Multiple monitors boost productivity by 35.5%

Workspaces equipped with three displays increase productivity by 35.5%, according to research commissioned by Fujitsu Siemens Computers. Employees...

Workspaces equipped with three displays increase productivity by 35.5%, according to research commissioned by Fujitsu Siemens Computers.

Employees can perform a typical knowledge-sector job much more efficiently at a three-display workspace than at a conventional one, according to a laboratory survey by the Fraunhofer Institute for Industrial Engineering (IAO), supported by Fujitsu.

Fujitsu said this is particularly relevant for jobs where digital information has to be processed very frequently, as is the case for scientists, editors, engineers or insurance company employees.

Overall, the study showed that larger screen areas increase productivity, and with the three-display workspace interconnected to form one desktop, Fraunhofer IAO scientists recorded increases in productivity of 35.5%.

The study was performed as part of the OFFICE 21 research project, and was supported by Fujitsu Siemens Computers which provided the test displays and PCs.

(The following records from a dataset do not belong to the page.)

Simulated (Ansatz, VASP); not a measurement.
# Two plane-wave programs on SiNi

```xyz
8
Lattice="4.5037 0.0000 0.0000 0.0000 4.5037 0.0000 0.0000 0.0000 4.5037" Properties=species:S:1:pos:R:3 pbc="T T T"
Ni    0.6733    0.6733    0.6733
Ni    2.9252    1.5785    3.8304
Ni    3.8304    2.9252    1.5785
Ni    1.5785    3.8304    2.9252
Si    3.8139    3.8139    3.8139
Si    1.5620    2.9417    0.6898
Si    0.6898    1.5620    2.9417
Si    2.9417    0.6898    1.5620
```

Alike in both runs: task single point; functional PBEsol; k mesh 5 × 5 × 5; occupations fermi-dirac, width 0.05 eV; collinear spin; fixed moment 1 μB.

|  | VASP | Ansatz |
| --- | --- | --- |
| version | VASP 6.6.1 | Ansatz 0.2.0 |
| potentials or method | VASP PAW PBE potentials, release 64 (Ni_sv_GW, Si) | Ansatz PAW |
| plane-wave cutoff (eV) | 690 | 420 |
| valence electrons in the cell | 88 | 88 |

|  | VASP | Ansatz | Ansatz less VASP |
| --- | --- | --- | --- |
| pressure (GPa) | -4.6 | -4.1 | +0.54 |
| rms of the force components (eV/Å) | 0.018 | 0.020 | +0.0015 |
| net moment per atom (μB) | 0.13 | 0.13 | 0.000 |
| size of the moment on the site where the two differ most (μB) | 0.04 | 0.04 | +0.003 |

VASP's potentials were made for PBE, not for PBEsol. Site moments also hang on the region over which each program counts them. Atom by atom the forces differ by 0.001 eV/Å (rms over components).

The Fraunhofer experts began the study with a test in which 67 people completed the same task at a conventional workplace with a 19in display.

The experts calculated a productivity benchmark to use as a reference, based on the time required and the points achieved for correctly solved partial tasks.

They then divided the participants into three groups: group one completed the next task using a 19in display, group two was allowed to use a 22in widescreen display, and group three was given a three-display workplace consisting of three 19in displays interconnected to form one workplace - as designed by the OFFICE 21 Information Worker's Workplace.

While group one increased productivity on the task by only 1.9% (based on the learning effect), group two increased efficiency by 8.4%, and group three were 35.5% more efficient in completing the task.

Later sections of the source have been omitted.